June 20 2013 Latest news:
Monday, August 20, 2012
In a season like this you only have to be away for a couple of days to find all manner of things clamouring for attention on your return, especially in the garden.
I find that even with staff to help me, there is always more catching up to do than I would wish for weeds have an unfortunate habit of suddenly appearing from nowhere, garden plants flop over where we have yet to give them support and pathways that we are sure were open and easily passable need opening up, again! Of course, the other job that is staring us in the face is that of dead-heading plants that have gone over. This important task can make or break a garden, for instance with a plant like argyranthemums which has daisies in various colours and flowers in flushes. As the first flush is starting to fade, the dead flowers must be removed at once, I have seen this task carried out where the flower heads have been removed but the stalks have been left! This is almost as bad as not removing them at all; these stalks must be taken back to the main stem so as to leave a comely cushion of foliage, fresh flowers will be reappearing in two or three weeks.
It is amazing what visitors take for granted in a garden. We tend to make Friday a tidy-up day in readiness for the weekend, this means that we try to cut the lawn edges, sweep the paths and generally clean up plants that need a little bit of extra TLC. These tasks are never seen by regular visitors so they know nothing of the trouble that we take but, wait until they start growing the kinds of plants that we are growing, then and only then will they appreciate that their charges are not all well behaved and too look the part there is a large amount of human intervention!

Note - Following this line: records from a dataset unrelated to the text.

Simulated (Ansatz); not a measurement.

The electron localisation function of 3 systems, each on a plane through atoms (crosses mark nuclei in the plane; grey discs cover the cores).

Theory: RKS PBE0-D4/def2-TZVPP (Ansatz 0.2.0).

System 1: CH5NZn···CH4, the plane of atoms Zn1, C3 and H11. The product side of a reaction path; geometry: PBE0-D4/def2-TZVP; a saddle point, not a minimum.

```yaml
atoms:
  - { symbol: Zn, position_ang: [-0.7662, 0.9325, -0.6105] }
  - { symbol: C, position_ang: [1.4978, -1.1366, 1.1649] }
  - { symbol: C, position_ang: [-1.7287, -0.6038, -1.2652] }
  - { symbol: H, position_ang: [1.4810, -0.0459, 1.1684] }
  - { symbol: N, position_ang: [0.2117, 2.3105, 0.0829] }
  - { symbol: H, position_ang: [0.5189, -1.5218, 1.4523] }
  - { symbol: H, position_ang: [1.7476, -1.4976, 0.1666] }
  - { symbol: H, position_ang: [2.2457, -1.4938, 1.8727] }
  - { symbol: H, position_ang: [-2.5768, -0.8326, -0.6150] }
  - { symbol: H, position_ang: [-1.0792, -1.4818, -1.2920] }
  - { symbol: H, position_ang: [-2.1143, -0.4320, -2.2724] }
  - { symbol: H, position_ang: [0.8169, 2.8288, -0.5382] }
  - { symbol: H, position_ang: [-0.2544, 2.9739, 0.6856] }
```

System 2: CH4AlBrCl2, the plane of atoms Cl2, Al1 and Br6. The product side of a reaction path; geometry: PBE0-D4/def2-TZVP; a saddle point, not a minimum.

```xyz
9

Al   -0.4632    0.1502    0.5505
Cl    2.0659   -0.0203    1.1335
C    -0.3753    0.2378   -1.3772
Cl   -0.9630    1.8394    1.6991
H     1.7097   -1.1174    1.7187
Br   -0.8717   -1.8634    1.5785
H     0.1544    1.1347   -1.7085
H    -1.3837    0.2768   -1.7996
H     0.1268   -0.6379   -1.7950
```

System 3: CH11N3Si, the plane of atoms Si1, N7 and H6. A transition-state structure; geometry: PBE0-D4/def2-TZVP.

Dead-heading campanulas a few days ago reminded me that it was time to sow Campanula pyramidalis for bringing into the house in July 2013, one has to think ahead. The secret to being successful with the Chimney Bell Flower, as it is known, is to get it growing strongly and into fairly large sized pots, I find that those known as Long Toms work best and they should be a minimum of 30 cms (12 inches) across otherwise the plant will not flower but, will linger on for another year gazing at you reproachfully for not providing it with enough room for its roots.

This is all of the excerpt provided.